|Photo: Frederick V. Nielsen, II|
Financial behaviorist, coach and author, Jacquette M. Timmons has two great obsessions: shoes, and getting people to see that “you don’t manage money – you manage your choices around money.” Though she left home at sixteen to study shoe design in New York City, an encounter with an Estee Lauder exec opened an entirely different path— to finance. She was hired as her assistant, then moved with her to Wall Street. At Bankers Trust (now Deutsche Bank) Jacquette worked her way up and moved over to the private bank, while working on her MBA in finance. In 1995, she started her own company, Sterling Investment Management, to focus on two specific arms: consumer-facing, with one-on-one coaching for singles, couples, and entrepreneurs, and institutional-facing, with workshops, panels, and speaking engagements. The common thread always people’s choices and relationship with money.
It seems you’ve found your niche; you are a financial behaviorist. What, exactly, does that mean? As a financial behaviorist, I focus on the human side of money by helping people prioritize their behavior, choices, and emotions with money – over the math of money. Behavioral economics and behavioral finance are disciplines that have been around for quite some time. The interest for me in the behavioral side started back in 1987 with the Black Monday stock market crash. While some people were freaking out, others remained totally calm. That fascinated me; what did they each know and what didn’t they know that contributed to their different reactions?
What inspired your book, Financial Intimacy: How to Create a Healthy Relationship with Your Money and Your Mate?

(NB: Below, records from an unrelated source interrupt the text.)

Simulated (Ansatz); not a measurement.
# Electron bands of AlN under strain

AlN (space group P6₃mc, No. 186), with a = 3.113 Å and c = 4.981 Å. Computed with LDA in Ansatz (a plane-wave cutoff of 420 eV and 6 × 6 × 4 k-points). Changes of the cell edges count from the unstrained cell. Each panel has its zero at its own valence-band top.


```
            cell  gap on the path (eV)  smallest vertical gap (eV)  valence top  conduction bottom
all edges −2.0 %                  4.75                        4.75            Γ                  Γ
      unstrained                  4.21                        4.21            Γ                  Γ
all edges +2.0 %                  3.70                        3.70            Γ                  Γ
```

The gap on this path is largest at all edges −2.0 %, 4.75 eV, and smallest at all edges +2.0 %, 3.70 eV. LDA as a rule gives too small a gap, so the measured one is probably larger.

One of my dearest friends died unexpectedly; he was absolutely an up-and-up guy, but he and his wife, also my friend, kept everything separate—there was a lot that she did not know about his finances. Then the father of a friend died, and that’s when her mother discovered they were $500,000 in debt — and not from their mortgage. Finally, I had a coaching client, who on paper is the epitome of financial success: a Wharton MBA, working on Wall Street, a high six-figure salary, day-to-day matters of money were not an issue whatsoever yet she and her boyfriend fought all the time about money. During our coaching engagement, we did the work to pinpoint what the issue was and pinpoint what to do about it. But what struck me with all three of those scenarios was what conversations are these smart, college-educated, professionals not having? What is it that couples are not talking about that leave women vulnerable when it comes to money. I started doing workshops called “Women, Money, and Romance” and every time I would do one, people wanted more. Financial Intimacy sprung from there; wanting to explore the intersection of love and money, but also looking at it from a social critic’s perspective. The numbers matter, but I dare say even more important are the emotional aspects of money and why you make the choices that you make.
Fostering honest dialogue about money is a key component of your practice. Tell us about your recently launched dinner conversation series.
The Comfort Circle™ dinners where we talk about money, business and life over food and wine was created to give people an environment to feel comfortable talking about money. The dinner is kept small, no more than twelve people to foster intimacy. Each month has a different theme. I create a run-of-show that includes question prompts and exercises that guide our discussion over dinner so that people walk away with a concrete takeaway of how they can apply the evening’s theme into their life and business.
Give us three bits of “Sterling” advice to offer Curly Nikki readers.
One, have a financial vision for your life. What it is you want money to do for you? What is it you would like to have happen? These questions are not just about the dollars and cents, but bring clarity to your financial vision.
Two, pay attention to your financial habits. Dedicate a day for just journaling the things you do with money, the thoughts you have about money and take a look and see what message you might be getting from the patterns that emerge.
And finally, stop putting money matters on the back burner. Nurture that relationship.